We hadn’t been in the park for 30 minutes before I realized we should leave, but then a stork shat on my arm, and that sealed the deal. It shouldn’t have taken a warm torrent of bird splatter to know it was time to go, but I know a cue when I see one. We were at the Kuala Lumpur Bird Park, and to be honest, it’s a pretty good zoo, as zoos go, with levels of space and cleanliness not found in many places that call themselves “animal sanctuaries.” There is some spectacular animal cruelty in Southeast Asia, and Kuala Lumpur Bird Park is not like that at all: by global zoo standards, it is a penthouse suite at a luxury resort.

However, it’s still a zoo. The animals are still contained in spaces far, far smaller than their natural habitat, and the walkways and lush hillsides are crowded with hundreds of species, many of them natural rivals. Birds of prey have it the worst, living in cramped, screened-in corridors lest they feed on their neighbors, and all birds there endure the constant containment of a net overhead. We saw both children and adults occasionally jeer the animals, sometimes so they could take a picture, and sometimes just for the hell of it, apparently. Even when the birds were not being hassled — admittedly, the behavior of zoo patrons varies widely — any bird residing there lives with the constant feeling of being watched.

I won’t continue giving money to some of these institutions just so my kids can gawk at a giraffe. And you know what? The kids are fine with that.

We shouldn’t be here, I thought. I looked at Keiko and the kids and could tell that they agreed — we had already seen too many unhappy-looking birds, and Felicia was near tears looking at some owls in small wire boxes. We were considering walking through one more exhibit when a particular stork’s foul (fowl?) defecation made its mark. We strode for the exit.

Fi at Chiang Mai zoo — An Epic EducationOk listen: I’m not about to take some moral high ground about animal rights and whatnot. I certainly have no right to. I’ve taken my kids to zoos and aquariums, and I’ve even recommended a few in blog posts and eBooks. I’ve made a point of avoiding the worst of them, but I think we may just stop going to them altogether, or at least become much more discerning about where we spend our money. I’ve been no savior to the animal kingdom. I’ve let my daughter feed a jaguar through a fence. I’ve paid for my kids to ride elephants in Thailand and “train” dolphins in Okinawa. I regret it now, but I won’t hide it from you, either. And hey, I still eat meat — not as much as I used to, perhaps, but a lot. At almost every meal, I dine on creatures from the sea and the farm, and often many that weren’t raised in either. So I can’t really jump on some soapbox or read off PETA talking points, even though I sympathize with them now more than any other time in my life. What I can do, however, is say that I won’t continue giving money to some of these institutions just so my kids can gawk at a giraffe. And you know what? The kids are fine with that. I thought I might have to explain how I felt in more detail to them, but they weren’t happy seeing animals in these kind of conditions any more than I was.

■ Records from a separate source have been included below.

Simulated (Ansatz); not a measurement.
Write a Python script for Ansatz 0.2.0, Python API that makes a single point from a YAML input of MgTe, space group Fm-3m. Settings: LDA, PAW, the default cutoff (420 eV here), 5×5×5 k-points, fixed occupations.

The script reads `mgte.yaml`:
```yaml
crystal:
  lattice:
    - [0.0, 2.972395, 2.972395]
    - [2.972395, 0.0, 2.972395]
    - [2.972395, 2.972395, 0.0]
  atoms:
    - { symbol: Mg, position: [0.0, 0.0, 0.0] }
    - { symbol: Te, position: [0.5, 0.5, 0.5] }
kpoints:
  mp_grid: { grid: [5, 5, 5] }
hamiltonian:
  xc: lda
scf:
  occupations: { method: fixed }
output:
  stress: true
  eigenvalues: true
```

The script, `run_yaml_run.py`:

A clean prison is still a prison, even if there is good landscaping, fresh paint, and inmates that are fascinating to look at.

I used to give aquariums a pass, basically because I have a bias towards mammals and birds: cruelty to elephants and eagles seems so much worse to me than to tuna and crabs. The problem is that most aquariums have dolphins, seals, penguins and other creatures, too.

And when you’re talking about animal cruelty in Southeast Asia specifically, you don’t have to go to a roadside zoo to see it. There are caged animals everywhere: dogs, monkeys, civet cats and others. I’ve been in homes where there is a different caged bird in every single room of the house. Every room. To be honest, it’s probably not that different in the West: less birds in rooms, of course, but the cruelty is still there, lurking behind the walls of factory farms.

There are some atrocious zoos out there, but those are easy to steer clear of. What the world is filled with, however, is “middle-of-the-road” zoos: not a pristine nature preserve, but also not some medieval torture chamber, either. This mid-range option often has clean walkways and larger pens. But a clean prison is still a prison, even if there is good landscaping, fresh paint, and inmates that are fascinating to look at.

Let’s not forget my hypocrisy: I’ll enjoy my plate of ribs, thank you very much, but please set the dolphins free…

I realize how this sounds: there are millions of kids around the world who want to — and deserve to — have the experience of seeing living animals at a safe distance. Zoos do that, and they often inspire a handful of those kids to go into careers related to conservation and the environment. I get that. I also realize how pompous it sounds to disparage keeping orangutans in captivity if you have the opportunity to see them in the wild. Not everyone can do that. And let’s not forget my hypocrisy: I’ll enjoy my plate of ribs, thank you very much, but please set the dolphins free. The global consumption of burgers, bacon and chicken wings alone causes more animal suffering and environmental damage than a thousand zoos and Seaworlds put together, so what exactly am I advocating here?

I don’t know. I really don’t know what I’m trying to say, exactly. I’m not exactly sure how I feel, what I want to do about it, or if I’m trying to convince you of anything. I just felt like I needed to write it. There is animal cruelty in Southeast Asia, and damn near everywhere else. It’s a fact, and I will not sugarcoat it. I can’t stop it — and if I’m honest with myself, it’s not something I want to throw my life into stopping — but I won’t hide it from my kids, either. I’m certainly not on a mission to save every living thing, and I’m fully aware that my family’s embargo of animal attractions won’t change a thing. What it will do, I hope, is help me and my kids better understand empathy, and perhaps motivate us to see animals in the wild more often. Awareness alone can help you make different choices — personal, individual choices. I know we eat more vegetables now because of some of those choices. So perhaps that’s what I’m trying to say: be aware of the choices you make, and discuss their impact. My plan is to make this a regular part of our education.

Perhaps a bird turd on my shirt started this post, but I truly hope that it leads to something more consequential.